Two years ago, we bought a house in the historic centre of Jerez in the south of Spain. The most unusual thing about this house was it had a garden or, rather, the potential for one. Most houses in this zone of the city are lucky to have a balcony or an inner courtyard. We have all three!
The house had been on the market for some time because, understandably, people found it hard to imagine this potential. At the back of the house there had been a casa de vecina or 'house of neighbours' which consisted, as is fairly typical in this kind of housing, of a handful of ramshackle dwellings with no planning permission. There was one toilet between them and a communal washing area consisting of a couple of large stone sinks. The roofs of the dwelling had caved in and no one had lived there for over twenty years. Removing the rubble took many wheelbarrows to many skips.
We didn't really have a plan for the garden but, as the rubble was cleared, a few ideas presented themselves. For example, once the builders had cleared away the loose bricks of the flat-roofed building at the end of the garden, a sturdy skeleton remained and we prompltly decided to make this into an outdoor shady area. I had secretly admired the vaulted ceiling in this dwelling so was glad something could be made of it. We were lucky also in that when the garden wall was revealed, its brickwork suggested there were archways there in the past. How long ago, we don't know, but certainly inspired by the Islamic past of the city.
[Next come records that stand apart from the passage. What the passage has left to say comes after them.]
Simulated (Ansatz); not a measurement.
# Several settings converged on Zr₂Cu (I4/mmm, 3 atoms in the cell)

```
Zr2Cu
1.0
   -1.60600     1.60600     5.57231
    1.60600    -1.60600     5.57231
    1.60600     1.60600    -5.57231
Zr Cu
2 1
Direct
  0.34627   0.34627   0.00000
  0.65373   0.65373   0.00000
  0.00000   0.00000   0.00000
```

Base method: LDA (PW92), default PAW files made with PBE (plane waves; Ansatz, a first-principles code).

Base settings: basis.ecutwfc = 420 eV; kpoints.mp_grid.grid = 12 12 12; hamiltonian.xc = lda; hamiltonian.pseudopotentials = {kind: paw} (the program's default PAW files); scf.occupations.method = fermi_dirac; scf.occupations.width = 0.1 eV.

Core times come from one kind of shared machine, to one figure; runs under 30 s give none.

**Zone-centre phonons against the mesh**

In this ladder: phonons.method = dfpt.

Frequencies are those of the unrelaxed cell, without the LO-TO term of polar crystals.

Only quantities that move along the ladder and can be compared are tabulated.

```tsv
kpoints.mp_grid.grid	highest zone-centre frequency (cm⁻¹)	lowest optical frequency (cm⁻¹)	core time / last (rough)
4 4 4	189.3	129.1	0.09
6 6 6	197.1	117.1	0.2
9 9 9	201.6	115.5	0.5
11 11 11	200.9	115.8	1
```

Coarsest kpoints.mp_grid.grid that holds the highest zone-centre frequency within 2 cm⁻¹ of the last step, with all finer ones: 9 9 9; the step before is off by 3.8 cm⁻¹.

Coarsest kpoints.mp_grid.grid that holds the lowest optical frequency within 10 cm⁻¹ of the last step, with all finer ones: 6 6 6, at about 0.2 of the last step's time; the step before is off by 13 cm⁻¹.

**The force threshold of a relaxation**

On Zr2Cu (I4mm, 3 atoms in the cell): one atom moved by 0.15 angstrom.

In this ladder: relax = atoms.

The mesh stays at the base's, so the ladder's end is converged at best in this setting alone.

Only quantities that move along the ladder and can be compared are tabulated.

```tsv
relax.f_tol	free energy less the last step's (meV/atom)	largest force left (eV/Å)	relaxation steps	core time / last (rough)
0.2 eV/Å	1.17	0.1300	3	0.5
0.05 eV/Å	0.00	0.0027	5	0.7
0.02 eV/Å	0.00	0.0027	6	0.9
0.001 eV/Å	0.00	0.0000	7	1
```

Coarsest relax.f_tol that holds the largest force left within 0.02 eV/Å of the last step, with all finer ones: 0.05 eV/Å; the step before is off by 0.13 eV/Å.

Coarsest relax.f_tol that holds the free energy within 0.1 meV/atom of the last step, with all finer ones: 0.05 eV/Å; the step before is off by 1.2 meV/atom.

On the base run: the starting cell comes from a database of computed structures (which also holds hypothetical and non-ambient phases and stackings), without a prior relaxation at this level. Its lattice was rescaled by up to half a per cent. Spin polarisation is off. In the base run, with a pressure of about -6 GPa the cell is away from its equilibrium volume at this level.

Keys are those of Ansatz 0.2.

Feeling frugal after the building project was subject to extension after extension, we used a very tall antique door that had been found in the garage, tidied it up and lay it across two saw horses for a table. Further frugality came into play with our Bedouin style 'couch': a single bed and mattress that was also in the house when we bought it. When buying a property in Spain, it's usual for it to come fully furnished and this can be a mixed bag erring toward a lot of throwing away. When the removal van arrived with our stuff, we gave the fellows a few hundred extra to take away most of what had been left once the van was empty. Some of the items we discarded from here were quite tragic...bags of mouse-eaten family photos, old bull fighting posters, headless plastic dolls and, la tour de force, a potty under a bed. We covered the single bed with a large Turkish carpet, the result of us finally giving in to vendors in Istanbul. Said carpet had lived folded in a cupboard for a few years. The Bedouin tray table, also bought on that trip to Istanbul, finally had an appropriate setting.
We had a lucky day when the thick layer of concrete over most of the ground was jack-hammered up to reveal original cobbles needing very little repair. Another revolation was the well, well, not exactly a well. imagine a massive demijohn in the ground, a thin neck and the round part going down about thirty feet. It is lined with toscos the old flat handmade bricks which allow the water to seep though. Full of clear odourless water, I tested it by filling a jar and putting in a goldfish. When there were no adverse effects, we pumped the water into the pond. Now we have a useful unchlorinated supply of water to top up our pond in summer.
I liked the idea of keeping as much of the tiled flooring as possible partly as a small reminder of the little houses that used to be there. We made gaps in the tiles and planted orange, lemon and lime trees along with plumeria, aromaticas (mint, lavendar, basil and rosemary) and succulents: all plants that can cope with the long hot and dry summer. A couple of sturdy walls were left standing and whitewashed to create another area of shade incorporating a roof of grape vines. We kept the communal sinks too and put plants in them, but the communal toilet has gone I'm afraid.